The Holocaust, Nuclear Winter, and the Cuban Embargo

Cuban Missile Crisis, cold war, bunker, HavanaCuban Missile Crisis, trenches, bunker, binocular

I am starting to write this blog on International Holocaust Remembrance Day, Wednesday, January 27th. Today marks 71 years since the liberation of Auschwitz. The end of the week will also mean the beginning of a new semester and back to teaching for me.

I had a cheerful time over the semester break reading about both the Holocaust and the consequences of a nuclear Armageddon before my trip to Cuba. The Holocaust book was Black Earth: The Holocaust as History and Warning by Timothy Snyder. One of my colleagues, a history professor at my school, recommended it to me as the only book he knows of that makes an explicit connection between climate change and the Holocaust. I had heard plenty about The Cold and the Dark: The World after Nuclear War by Paul R. Ehrlich, Carl Sagan, Donald Kennedy and Walter Orr Roberts, but had never read it.

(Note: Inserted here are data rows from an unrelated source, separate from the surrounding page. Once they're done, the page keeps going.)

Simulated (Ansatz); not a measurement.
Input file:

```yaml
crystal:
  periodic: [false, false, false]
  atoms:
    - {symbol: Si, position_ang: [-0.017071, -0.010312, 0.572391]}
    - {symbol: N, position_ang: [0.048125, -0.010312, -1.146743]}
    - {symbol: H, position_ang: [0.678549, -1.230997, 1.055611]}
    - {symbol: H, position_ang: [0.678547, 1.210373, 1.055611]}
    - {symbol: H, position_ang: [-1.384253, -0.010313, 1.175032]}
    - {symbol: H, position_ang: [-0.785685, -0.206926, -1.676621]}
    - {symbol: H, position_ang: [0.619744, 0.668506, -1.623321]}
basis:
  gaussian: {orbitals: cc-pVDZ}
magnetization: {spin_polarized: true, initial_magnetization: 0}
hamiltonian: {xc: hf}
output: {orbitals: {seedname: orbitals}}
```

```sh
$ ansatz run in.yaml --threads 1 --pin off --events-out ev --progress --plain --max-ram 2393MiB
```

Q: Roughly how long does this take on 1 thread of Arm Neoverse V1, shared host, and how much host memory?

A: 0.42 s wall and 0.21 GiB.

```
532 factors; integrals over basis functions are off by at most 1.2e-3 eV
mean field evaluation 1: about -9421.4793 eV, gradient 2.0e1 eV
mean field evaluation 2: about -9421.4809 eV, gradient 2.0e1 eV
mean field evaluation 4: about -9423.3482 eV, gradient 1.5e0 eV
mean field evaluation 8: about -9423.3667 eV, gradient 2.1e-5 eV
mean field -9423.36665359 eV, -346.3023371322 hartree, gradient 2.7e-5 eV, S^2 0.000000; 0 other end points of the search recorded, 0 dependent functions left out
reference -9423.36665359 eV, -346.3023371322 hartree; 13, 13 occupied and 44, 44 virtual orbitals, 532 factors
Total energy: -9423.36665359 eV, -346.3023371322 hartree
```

The connection between climate change and the Holocaust is a repeated theme here on Climate Change Fork, starting with my first blog. A new aspect that emerged to me reading Snyder’s book was the importance of the destruction of state in the Nazis ability to industrialize the murder of Jews. The Nazis believed that annihilating Jews would rebalance the planet to a German advantage. To accomplish this, the Germans set about destroying other states with large Jewish populations. They absorbed Austria, tore apart Czechoslovakia and demolished Poland. In fact, some parts of Poland were hit twice: once by the Soviets and once by the Germans. The destruction of the three Baltic States and significant parts of the western Soviet Union accounted for nearly 5 million murdered Jews. That number represents an estimated 90% of the Jewish population of those states. States that were occupied by the Germans but remained functional, such as France, Holland, Belgium, Denmark, Norway, and even Germany, lost a relatively smaller percentage of their Jewish population. Snyder argues that as long as a state functions – in any capacity – it has the power and obligation to protect its citizens.

My visit to Cuba gave a very strong impression that the United States did almost everything in its power to destroy the state government of Cuba following the 1959 revolution in which Castro’s forces deposed Batista’s regime. The United States tried to accomplish this destruction primarily via economic means (i.e. through the embargo and other measures). That said, there were also several documented attempts to reach the same goal using military means, mainly through CIA activities; the most publicized of these was the Bay of Pigs infiltration.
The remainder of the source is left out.